The supper took place, and it was nearly dawn when the Czar left the mess of the Lancers of the Guard, where he declared that he had spent a most pleasant evening. He drove in a motor-car back to Tsarskoye Selo in a very enjoyable frame of mind, which did not require the encouragement of his aide-de-camp, who sat next to him, to become a boisterous one. Lots of champagne had been drunk during the meal, and even after, and when some one in the gay assembly had ventured to say that the only pity of the whole thing was that no representatives of the fair sex had been invited to enliven the party with their presence, Nicholas II. had heartily echoed the regret expressed by the officer in question. Orloff, when alone with the Sovereign, had very cleverly turned the conversation into the same channel, and at last had wormed out of his Imperial Master the confession that he was very unhappy at the extreme coldness of character of his Consort, whose beauty he admired just as much as on the day he had married her. The Colonel, upon this, had ventured to express the conviction that this coldness was only assumed, and proceeded perhaps from jealousy more than from anything else. When at last Tsarskoye Selo was reached, instead of accompanying Nicholas to his own apartments, as it was part of his duties to do, he brought him to the door of the Empress’s room, which he opened and closed upon him.
The next day a pale and haggard woman appeared in Anna Wyrubewa’s house, coming to seek consolation in what she considered an overwhelming misfortune, and while she was sobbing out the agony of her soul with her head hidden in her friend’s lap, a strong man who had borne many a misfortune without flinching, and who had stood calm and unmoved while his heart had been breaking, was sitting alone in his room, his head hidden in his hands, and hot tears dropping one by one between his fingers on the table over which he was leaning, in his overwhelming despair.
XII
LOVED AT LAST
AFTER a storm there comes, generally, so they say, at least, a great calm. And in a certain sense this happened in regard to the troubled mind of the Empress Alexandra. As time went on, she recognized the value of the good advice which she had received from Madame Wyrubewa as well as from Colonel Orloff. Her relations with the Czar, which had been more than strained for long months, became gradually better when she could at last tell him that she had once again, and this time without any mistake, the hope of giving him the Heir for which they had been longing. She saw his former confidence in her return, together with his affection; an affection to which she did not perhaps respond, but which she nevertheless appreciated, perhaps because she was told she ought to do so.

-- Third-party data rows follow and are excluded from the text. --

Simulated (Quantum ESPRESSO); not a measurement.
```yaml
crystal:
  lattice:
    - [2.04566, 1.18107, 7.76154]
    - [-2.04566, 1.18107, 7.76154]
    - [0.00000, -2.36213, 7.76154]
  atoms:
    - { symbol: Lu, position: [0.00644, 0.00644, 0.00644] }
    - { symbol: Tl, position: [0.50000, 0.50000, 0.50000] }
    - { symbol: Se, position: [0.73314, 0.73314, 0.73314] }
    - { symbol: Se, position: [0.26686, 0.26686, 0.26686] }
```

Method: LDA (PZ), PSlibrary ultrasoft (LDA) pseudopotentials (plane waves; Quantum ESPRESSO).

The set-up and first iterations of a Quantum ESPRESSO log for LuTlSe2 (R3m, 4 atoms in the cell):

The fact was that her two friends were doing their best to get her to take a healthier view of her own position than had been the case until then. Intrigues at the Court were getting worse and worse, as the various events which finally brought about the Japanese war were slowly unfolding themselves, and it became every day more important for the security of the Empress that she should not disinterest herself from all that was going on around her, as had been her wont, since she had allowed disappointment and sorrow to overpower her.